We’re continuing to see parallels between the world overall and the world of technology; between global economic issues and tech issues. It’s so logical (the parts conform, after all, to the Model of the Whole) that you have to wonder if it’s an accident!
Egypt is proving that online social network services can build a rebellion, but not necessarily create an alternative to what’s being rebelled against. Governments, and even more so societies, are complex systems that arise either through the clever planning of a small group of very knowledgeable people or through a protracted period of trial and error that can generate disastrous missteps.
Telecommunications policy, and broadband policy in particular, are impacted by the same dichotomy. We have successfully torn down the “old” model of public networking but we’ve not yet created something that can provably replace it. The challenges of today are rooted back as far as the Modified Final Judgment in the early ‘80s that launched global privatization of telecom. From that moment to this, we’ve taken each step largely based on public outcry over the effects of the last rather than studied assessment of the likely consequences.
The FCC now says that Universal Service is Universal Broadband, for example. If broadband is shifting its application to delivery of online video, isn’t that the same as saying that everybody should get free cable or satellite, or have their services subsidized? The FCC says that the Internet is an open conduit for information, where everyone should have an equal chance to deliver their products/services to consumers. Is it then something like spectrum, whose use we regulate in the public good? You get the picture here. Taken in isolation, these decisions or steps are logical, but we’re creating new definitions by default, by rejecting old ones without replacing them. What entitles a “service” to be judged “universal”? What is a “neutral” or “open” Internet?

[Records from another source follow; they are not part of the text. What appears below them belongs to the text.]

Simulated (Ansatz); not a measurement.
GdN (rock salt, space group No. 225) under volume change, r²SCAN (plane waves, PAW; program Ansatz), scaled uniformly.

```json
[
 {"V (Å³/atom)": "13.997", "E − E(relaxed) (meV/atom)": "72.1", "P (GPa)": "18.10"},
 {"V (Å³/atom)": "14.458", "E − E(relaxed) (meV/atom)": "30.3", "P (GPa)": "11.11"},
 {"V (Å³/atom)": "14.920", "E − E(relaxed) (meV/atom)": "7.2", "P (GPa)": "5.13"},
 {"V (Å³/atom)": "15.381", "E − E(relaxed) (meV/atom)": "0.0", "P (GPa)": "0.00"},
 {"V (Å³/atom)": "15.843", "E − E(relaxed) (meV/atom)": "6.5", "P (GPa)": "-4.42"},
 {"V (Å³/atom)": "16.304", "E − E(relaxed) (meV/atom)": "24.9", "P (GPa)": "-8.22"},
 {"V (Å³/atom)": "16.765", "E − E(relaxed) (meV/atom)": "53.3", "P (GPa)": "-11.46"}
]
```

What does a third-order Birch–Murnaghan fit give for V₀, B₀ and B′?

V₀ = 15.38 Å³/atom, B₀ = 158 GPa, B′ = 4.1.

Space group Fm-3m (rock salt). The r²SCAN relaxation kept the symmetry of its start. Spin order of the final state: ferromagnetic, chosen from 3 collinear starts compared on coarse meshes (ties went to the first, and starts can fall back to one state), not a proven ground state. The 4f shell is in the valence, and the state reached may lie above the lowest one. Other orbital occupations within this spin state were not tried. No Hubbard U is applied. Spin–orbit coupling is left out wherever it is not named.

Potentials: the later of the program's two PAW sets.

Congress is likely to get a shot at privacy with legislation due to be introduced that would set standards for tracking. Congress already has a bill that says that under no conditions can content providers be asked to pay for handling of traffic. Maybe Billy Joel had the right idea:
They will tell you, you can’t sleep alone in a strange place
Then they’ll tell you, you can’t sleep with somebody else
Ah, but sooner or later you sleep in your own space
Either way it’s okay to wake up with yourself.
We’re closing off economic doors everywhere, and yet economics are the foundation of all markets. Everybody in a commercial framework has to make money, and so some set of people have to pay it. Otherwise, the market wakes up eventually as an empty definition; a bazaar with neither sellers nor buyers because it has no currency of exchange.
The success of the iPhone, of Android, and the growing success of tablets is an indicator of revolution that’s as clear and as convulsive as could be represented by demonstrators in an Egyptian square. But it’s also a revolution, a rebellion, and not a replacement. Creating a new way to consume information doesn’t create a new information market, only new demand. There has to be a New Supply too. The question in telecom, as in Egypt, is whether the forces of change act faster than the forces of reconstruction. Anarchy is the default form of government, and also the default state of a market. It’s not typically the desired state for either one.
Are we seeing the failure of the “social” or “crowdsource” model here on a geopolitical and market scale? I wonder. Ask a million people a question and you’ll likely get a consensus, but not necessarily the right answer. Is a true popular democracy, or a true consumeristic market, doomed to fail because it is incapable of creating a functional system for its own operation? I wonder that too.